Best known as the “Accountant Who Beat Halliburton,” Anthony Menendez is widely recognized for his courageous whistleblower efforts in a decade-long legal battle with Halliburton. The forensic consulting expert will be visiting Culverhouse as part of the College’s J. Craig Smith Endowed Chair of Business Integrity Ethics Lecture Series on Monday, April 22 at 7:00 p.m. in the College’s Alston 30 lecture hall. The lecture is hosted by the J. Craig Smith Endowed Chair of Business Integrity and the Academic Honor Council. The lecture is open to all students, faculty, and staff.
More About Anthony Menendez
Despite having no formal legal training, he represented himself during the appeals process and ultimately prevailed in the Fifth Circuit Court of Appeals. The ruling has had a positive impact on corporate whistleblower law under the Sarbanes-Oxley Act and has led to significantly increased protections for all corporate whistleblowers.

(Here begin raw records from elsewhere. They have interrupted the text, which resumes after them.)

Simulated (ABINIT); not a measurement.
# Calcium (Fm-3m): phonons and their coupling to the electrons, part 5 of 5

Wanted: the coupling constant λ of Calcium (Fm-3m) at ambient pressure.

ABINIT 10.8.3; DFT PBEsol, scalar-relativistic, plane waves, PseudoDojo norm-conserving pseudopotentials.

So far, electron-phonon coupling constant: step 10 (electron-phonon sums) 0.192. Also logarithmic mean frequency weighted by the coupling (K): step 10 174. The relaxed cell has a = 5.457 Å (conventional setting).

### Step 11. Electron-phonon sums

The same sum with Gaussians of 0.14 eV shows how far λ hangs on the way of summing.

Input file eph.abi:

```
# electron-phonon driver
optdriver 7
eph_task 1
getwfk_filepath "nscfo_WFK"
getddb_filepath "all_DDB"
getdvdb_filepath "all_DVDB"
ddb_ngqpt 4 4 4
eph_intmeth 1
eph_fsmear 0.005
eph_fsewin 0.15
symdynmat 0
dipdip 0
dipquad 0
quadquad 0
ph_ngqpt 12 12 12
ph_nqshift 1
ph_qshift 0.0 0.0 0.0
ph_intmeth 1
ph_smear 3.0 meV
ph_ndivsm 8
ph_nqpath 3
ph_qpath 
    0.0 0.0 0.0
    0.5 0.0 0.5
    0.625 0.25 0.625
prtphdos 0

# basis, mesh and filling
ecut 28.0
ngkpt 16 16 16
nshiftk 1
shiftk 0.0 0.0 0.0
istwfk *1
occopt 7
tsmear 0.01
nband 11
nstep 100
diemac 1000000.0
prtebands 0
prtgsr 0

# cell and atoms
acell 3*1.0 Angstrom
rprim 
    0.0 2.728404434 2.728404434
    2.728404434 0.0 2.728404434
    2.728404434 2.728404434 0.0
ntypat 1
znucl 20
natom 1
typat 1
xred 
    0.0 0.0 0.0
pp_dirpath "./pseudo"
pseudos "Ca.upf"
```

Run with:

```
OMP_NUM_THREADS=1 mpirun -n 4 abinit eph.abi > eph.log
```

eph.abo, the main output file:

Menendez is a recognized expert in financial accounting and SEC reporting. For more than two decades he has been identifying, researching, and resolving complex accounting and business transactions. He is a former top controller at General Motors, where he was responsible for accounting and reporting for more than $100 billion in annual revenues. He played a key role in GM’s historic effort to emerge from bankruptcy and complete one of the largest IPO’s in history. Menendez also worked as an audit executive with Ernst & Young, where he focused on entrepreneurial and emerging growth companies. Throughout his career, he has trained professionals around the world on business ethics, fraud, professional standards, and SEC reporting rules. As a forensic consulting expert, he works with attorneys representing shareholders in complex nationally litigated cases involving allegations of improper financial reporting and auditing.
About the J. Craig Smith Endowed Chair of Business Integrity and Lecture Series
The J. Craig Smith Endowed Chair of Business Integrity established to support the study of ethics and develop projects to nurture social responsibility and reflective, thoughtful citizenship. Learn more about Culverhouse’s approach toward ethics here.
From 1951-1970, James Craig Smith was President and CEO of Avondale Mills, a textile company founded in Birmingham by his grandfather, Braxton Bragg Comer, in 1865. Mr. Smith was considered an innovative leader in the textile industry – the recurring themes throughout his work at Avondale were honesty, integrity, and compassion.
J. Craig Smith’s legacy continued after his death. His daughter, Mignon C. Smith, made a generous donation to The University of Alabama in 2005 to establish the J. Craig Smith Endowed Chair of Business Integrity and the Center for Ethics and Social Responsibility. Dr. William E. Jackson III, Professor of Management and Professor of Finance, currently holds the Smith Foundation Chair.